Writing When Life Happens

My son is two-and-a-half years old. He is also teething. If you’re familiar with toddler boys and/or teething, I can probably stop here and wait for your virtual hug. If you’re not, I’ll just say it’s been a rough week—partly because I had a plan.

Yep, I’m back into planning things, making lists, feeling accomplished when I can check things off my list, keeping a tally of all I have to do, yada, yada, yada. And this is all well and good when things go according to plan. When they don’t, the lists just become a false sense of security. That’s what happened this week.

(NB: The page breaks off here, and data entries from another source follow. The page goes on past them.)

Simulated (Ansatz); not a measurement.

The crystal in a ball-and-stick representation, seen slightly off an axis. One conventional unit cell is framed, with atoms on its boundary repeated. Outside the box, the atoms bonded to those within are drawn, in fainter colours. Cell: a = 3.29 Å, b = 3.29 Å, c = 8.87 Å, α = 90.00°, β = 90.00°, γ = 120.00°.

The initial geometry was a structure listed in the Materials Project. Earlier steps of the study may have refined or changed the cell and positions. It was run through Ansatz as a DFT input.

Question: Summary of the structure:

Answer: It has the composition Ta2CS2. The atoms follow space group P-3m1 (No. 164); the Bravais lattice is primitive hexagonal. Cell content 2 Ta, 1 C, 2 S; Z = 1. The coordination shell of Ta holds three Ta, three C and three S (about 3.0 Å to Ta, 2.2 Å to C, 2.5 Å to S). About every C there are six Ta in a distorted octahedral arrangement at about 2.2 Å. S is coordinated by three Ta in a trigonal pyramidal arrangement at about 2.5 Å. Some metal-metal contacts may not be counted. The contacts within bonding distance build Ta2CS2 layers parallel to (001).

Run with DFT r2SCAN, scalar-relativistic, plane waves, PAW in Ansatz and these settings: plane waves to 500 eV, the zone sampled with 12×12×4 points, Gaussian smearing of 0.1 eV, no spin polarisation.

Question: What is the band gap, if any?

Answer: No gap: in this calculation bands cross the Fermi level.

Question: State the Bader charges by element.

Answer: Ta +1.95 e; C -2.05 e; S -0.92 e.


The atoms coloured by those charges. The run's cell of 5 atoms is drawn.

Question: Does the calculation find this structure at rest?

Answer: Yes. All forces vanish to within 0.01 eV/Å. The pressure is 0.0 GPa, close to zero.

First, the teething. That was a surprise in itself because I thought we were done with the worst of it. Apparently, the teeth feel differently. They’re not done partying and hurting my little guy. So, the nights were bad, which led to the days being bad, which did not help our will he/won’t he nap situation. Then, yesterday, those darn teeth were especially wicked and caused Little Guy to run a fever so I canceled my sitter and plans. Today, had a sitter but Hubby studying for exam and sitter can’t stay late so so much for my writing plans. Oh, and re nap situation—that was when I would write too, so that’s not been happening. And my little lists are sitting and mocking me—not intentionally, of course, because my lists are cute and sweet and mean no harm—and I have projects I need to finish (they may have long term deadlines but still), and I just want to write because it calms and makes things feel less chaotic.

This all got me thinking about how other people do it. All you people with lots of obligations besides writing, how do you get things done when life gets in the way? I love my family, love spending time with my son, but then I get a few weeks where I can’t seem to get anything done. I feel like other people find a way. Where? How? I know people who write when kids are asleep but if they don’t go to bed until later and still don’t sleep through the night, when do you do it? I’m not writing this to complain. Really. I just need some advice. Anything. One of the Tenners, Scott William Carter, just created something called  Games Writers Play. His first is to write 30 minutes or 500 words a day, whichever comes last. I think this is a start. That’s what I’ll do tonight. But what else? One thing I learned is that I need deadlines. Whether people read what I write or not, even having to report to them to acknowledge that I wrote, would work for me. Will you be the lucky one I rope in as my report-to person? Want to volunteer? 🙂

Tell me your ideas or advice. Do you just suck up the hard weeks and make up for the loss when things get better? I can do that, but have to learn not to feel guilty in the interim. And guilt is another entry altogether—guilt for not spending time with son to write, guilt for not writing enough, etc. I can bore you will all that another time.